“If the church is to be any sort of counter-cultural movement, if it is to have any effective witness to a watching, suspicious world, it better be able to model what it means to love someone who vehemently disagrees with you on a whole range of cultural and political matters.”
I entreat Euodia and I entreat Syntyche to agree in the Lord…whose names are in the book of life. (Phil 4)
The turn of politics in the West clearly shows that that Christians who aren’t on the same page politically better recognize they’re in the same book. If they don’t then there’s a shameful schism coming to the church that will expose how in thrall we are to earthly politics as our true hope.
If my Facebook page is telling me anything these past days (indeed the past six to twelve months), it’s this: Many Christians are dangerously close to aping the partisanship of the world when it comes to how they view those who disagree with them politically.
The age of respectful discourse is pretty much over in the public political square. That much seems clear. And it won’t be coming back any time soon. That too is clear. Where it bottoms out we can’t tell, but at the moment the aim of the game seems to be to see how one can despise and scorn those who hold opposing views.
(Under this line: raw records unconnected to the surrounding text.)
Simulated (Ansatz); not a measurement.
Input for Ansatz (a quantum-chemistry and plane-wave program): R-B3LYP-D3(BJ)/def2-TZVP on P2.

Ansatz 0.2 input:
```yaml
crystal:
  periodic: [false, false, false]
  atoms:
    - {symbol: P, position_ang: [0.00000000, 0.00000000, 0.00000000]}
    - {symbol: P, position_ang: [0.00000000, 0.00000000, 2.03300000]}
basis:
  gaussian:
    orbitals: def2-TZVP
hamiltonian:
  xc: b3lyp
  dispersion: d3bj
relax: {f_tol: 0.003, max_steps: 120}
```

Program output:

And Christians, in line with other cultural drifts, are heading right over that precipice not simply in their engagement with the secular world, but with fellow believers.
Don’t believe me? Then if you’re a Christian posting anti-Trump messages on Facebook, how do you feel about those Christians who are glad he’s President because he going to slow down the gleeful shut down of the Christian voice by a liberal agenda? Or because Clinton’s views on abortion negate the idea that all human life is sacred?
And if you’re a Christian posting pro-Trump messages on Facebook, how do you feel about those Christian women who are marching against him because of his dreadful moral character and sexually degrading statements? Or because Trump’s view on immigrants is dog-whistling?
And what if those people were in the same church? Well, we can sort that out can’t we? We can change churches until we find one that’s reflective of all our political persuasions. Just like Paul told opposing factions to do – Jew (weak) and Gentile (strong), in Romans, or perhaps even to the two ladies quoted in Philippians 4 who are at each others’ throats; Euodia and Syntyche.
Except he didn’t. He wouldn’t. He can’t. Not because he can’t, but because the gospel of King Jesus won’t let him. The gospel that brought an end to the enmity between God and humanity brought, as a byproduct, an end to the enmity between humanity and humanity. Pure and simple.